Performance, Workgroup size

Discussion created by Tasp on Apr 13, 2010
Latest reply on Aug 12, 2010 by jeff_golds

This is from the documentation of the c++ bindings:


global     describes the number of global work-items in will execute the kernel function. The total number of global work-items is computed as global_work_size[0] * ... * global_work_size[work_dim - 1].

local     describes the number of work-items that make up a work-group (also referred to as the size of the work-group) that will execute the kernel specified by kernel.


If local is NullRange and no work-group size is specified when the kernel is compiled, the OpenCL implementation will determine how to break the global work-items specified by global into appropriate work-group instances. The work-group size to be used for kernel can also be specified in the program source using the __attribute__((reqd_work_group_size(X, Y, Z))) qualifier. In this case the size of work group specified by local_work_size must match the value specified by the reqd_work_group_size attribute qualifier.

Now I just set "local" to NullRange, but this leads to bad performance with Intel Core2 Duo @ 3.0GHz beeing faster than HD4850 on kernels that do mostly convolutions.

From the convolution example:

In the above call, we also need to pass in a workgroup size. During computation, items within a work-group can share certain data and avail of some synchronization mechanisms tha t are not available to items across workgroups. We do not need any of those features in our current kernel, so it is tempting to use a workgroup of size 1.


While that will work in principle and produce correct results, that can produce bad performance. There are many considerations while choosing the appropriate workgroup size, including which device (CPU or GPU) the kernel is to be run on. We will not go into those details in this writeup; for our runs on the CPU device, we will use the largest possible workgroup size (32x32).

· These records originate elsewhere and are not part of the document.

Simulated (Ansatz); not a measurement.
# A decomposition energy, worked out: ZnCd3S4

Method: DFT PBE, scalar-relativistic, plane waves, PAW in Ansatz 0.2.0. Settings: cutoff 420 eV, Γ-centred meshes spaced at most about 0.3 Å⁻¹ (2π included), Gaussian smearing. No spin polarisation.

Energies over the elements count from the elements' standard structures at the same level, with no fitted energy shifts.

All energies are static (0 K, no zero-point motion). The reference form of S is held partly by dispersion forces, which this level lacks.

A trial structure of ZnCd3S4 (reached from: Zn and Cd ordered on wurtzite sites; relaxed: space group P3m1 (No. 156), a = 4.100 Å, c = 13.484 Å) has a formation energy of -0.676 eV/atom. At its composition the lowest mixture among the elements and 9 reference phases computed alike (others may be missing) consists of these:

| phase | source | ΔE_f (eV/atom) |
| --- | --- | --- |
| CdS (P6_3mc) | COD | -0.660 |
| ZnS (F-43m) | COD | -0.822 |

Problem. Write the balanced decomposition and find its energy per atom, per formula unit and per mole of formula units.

Now on a CPU device I get:


Max compute units:                 2
  Max work items dimensions:             3
    Max work items[0]:                 1024
    Max work items[1]:                 1024
    Max work items[2]:                 1024
  Max work group size:                 1024

On the HD4850 it's 200 compute units and size 256 instead of 1024 (if I remember correctly).

My questions is now how to choose the local work group size for best performance if I want to do simple convolutions on images ranging from 100x100 to 2000x2000?